More comparison with existing methods? - Githubissues

digantamisra98 / Mish

Official Repository for "Mish: A Self Regularized Non-Monotonic Neural Activation Function" [BMVC 2020]

https://www.bmvc2020-conference.com/assets/papers/0928.pdf

MIT License

1.29k stars 130 forks source link

More comparison with existing methods? #24

Closed DonaldTsang closed 4 years ago

DonaldTsang commented 4 years ago

Just wondering if all Activation Functions have been addressed in the ReadME.

DonaldTsang commented 4 years ago

Sent a notice to each of the repos for further comments.

digantamisra98 commented 4 years ago

Hi. Thanks for raising the issue. Comparison/ Benchmarks have been presented in this paper/ repository for Mish vs Swish, GELU and SELU. PAU and X-Units are not in my priority list to have a comparison against, but I can definitely run some experiments in the coming week. Additionally, xUnit is a block and not a function, so the more sensible approach would be to replace the non-linearity in xUnit with Mish and compare the two variant. Also, for all the other activations that has been mentioned in the links you have posted are not in my To-do list currently. And as I see those activation functions are pretty exotic, usually we try to compare against activation functions used in General practices. But, if you'd like to benchmark against some of the activation in those list which are already not compared against, feel free to report the results. Thanks! Will be closing the issue as of now. Please re-open the issue at your own discretion.

DonaldTsang commented 4 years ago

And as I see those activation functions are pretty exotic, usually we try to compare against activation functions used in General practices.

It is due to their exotic nature that make it interesting to compare, as they may contain hidden information regarding what an optimal activation function should or should not look like. I would like to look into the issue as well.

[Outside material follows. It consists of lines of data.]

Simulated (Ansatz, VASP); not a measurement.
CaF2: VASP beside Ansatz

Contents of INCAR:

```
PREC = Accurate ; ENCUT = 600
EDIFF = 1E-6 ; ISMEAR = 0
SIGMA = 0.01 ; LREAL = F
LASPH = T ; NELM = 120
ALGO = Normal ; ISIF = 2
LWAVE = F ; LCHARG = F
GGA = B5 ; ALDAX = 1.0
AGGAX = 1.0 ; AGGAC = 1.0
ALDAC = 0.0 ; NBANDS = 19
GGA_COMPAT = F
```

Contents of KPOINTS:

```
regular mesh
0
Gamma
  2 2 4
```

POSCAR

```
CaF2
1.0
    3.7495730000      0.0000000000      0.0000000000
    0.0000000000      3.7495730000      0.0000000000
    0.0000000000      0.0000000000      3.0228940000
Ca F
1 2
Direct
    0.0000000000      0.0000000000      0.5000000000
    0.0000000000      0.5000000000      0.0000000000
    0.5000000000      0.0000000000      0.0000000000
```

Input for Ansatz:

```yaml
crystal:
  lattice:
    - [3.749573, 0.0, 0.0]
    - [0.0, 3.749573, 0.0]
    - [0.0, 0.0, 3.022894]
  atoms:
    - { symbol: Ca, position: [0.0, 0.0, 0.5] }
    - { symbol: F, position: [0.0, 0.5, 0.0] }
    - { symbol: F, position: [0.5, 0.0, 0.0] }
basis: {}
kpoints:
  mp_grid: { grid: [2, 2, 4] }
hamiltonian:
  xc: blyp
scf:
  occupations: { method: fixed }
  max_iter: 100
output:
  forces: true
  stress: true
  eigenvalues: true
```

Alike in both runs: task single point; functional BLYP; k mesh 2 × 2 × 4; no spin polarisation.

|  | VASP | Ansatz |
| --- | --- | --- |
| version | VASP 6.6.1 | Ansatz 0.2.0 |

For reference one of the paper "Searching for Activation Functions" has a GitHub at https://github.com/Neoanarika/Searching-for-activation-functions and it might be possible to integrate that into the test.

digantamisra98 commented 4 years ago

@DonaldTsang "Searching for Activation Functions" is the paper for Swish. All of my tests have compared Mish with Swish. What do you mean exactly by tests?

DonaldTsang commented 4 years ago

@digantamisra98 the paper itself did list other "exotic forms" (not Swish itself) in Table 2 that are not on the table in the readME of the Mish, I would assume it is due to differences in naming schemes? If it is not just a difference in naming schemes, and that there are some activation functions that could be integrated into the repo for benchmarks, that would be great.

digantamisra98 commented 4 years ago

@DonaldTsang The authors of that paper used a reinforcement learning algorithm to search the function space to obtain the best possible non-linear function which qualifies as an activation function. Out of all that were obtained in that search, Swish performed the best and hence I used Swish as a comparison benchmark against Mish and not the other activation which the algorithm found in that paper.

DonaldTsang commented 4 years ago

@DonaldTsang So the other algorithms in https://github.com/Neoanarika/Searching-for-activation-functions/blob/master/src/rnn_controller.py#L22 might not be as useful or as common, but worth exploring, I would assume? Or are you saying that the activation functions listed in the paper itself is "filler"?

digantamisra98 commented 4 years ago

@DonaldTsang The other activation found by the search in that paper were not as efficient as Swish. Quoting from the paper's abstract itself:

Using a combination of exhaustive and reinforcement learning-based search, we discover multiple novel activation functions. We verify the effectiveness of the searches by conducting an empirical evaluation with the best discovered activation function. Our experiments show that the best discovered activation function, f(x) = x · sigmoid(βx), which we name Swish, tends to work better than ReLU on deeper models across a number of challenging datasets.

DonaldTsang commented 4 years ago

But would they at least have some historical significance, as some are "close calls" e.g. (atan(x))**2−x and cos(x)-x? For notes though max(x,tanh(x)) is basically ISRLU with tanh instead of ISRU, which can also be switched out with atan or softsign.

digantamisra98 commented 4 years ago

@DonaldTsang my current work with Mish involves more about Mean Field Theory - helping to find the Edge of Chaos and Rate of Convergence for Mish. These are more relevant since it will help to understand more of what's an ideal activation function like.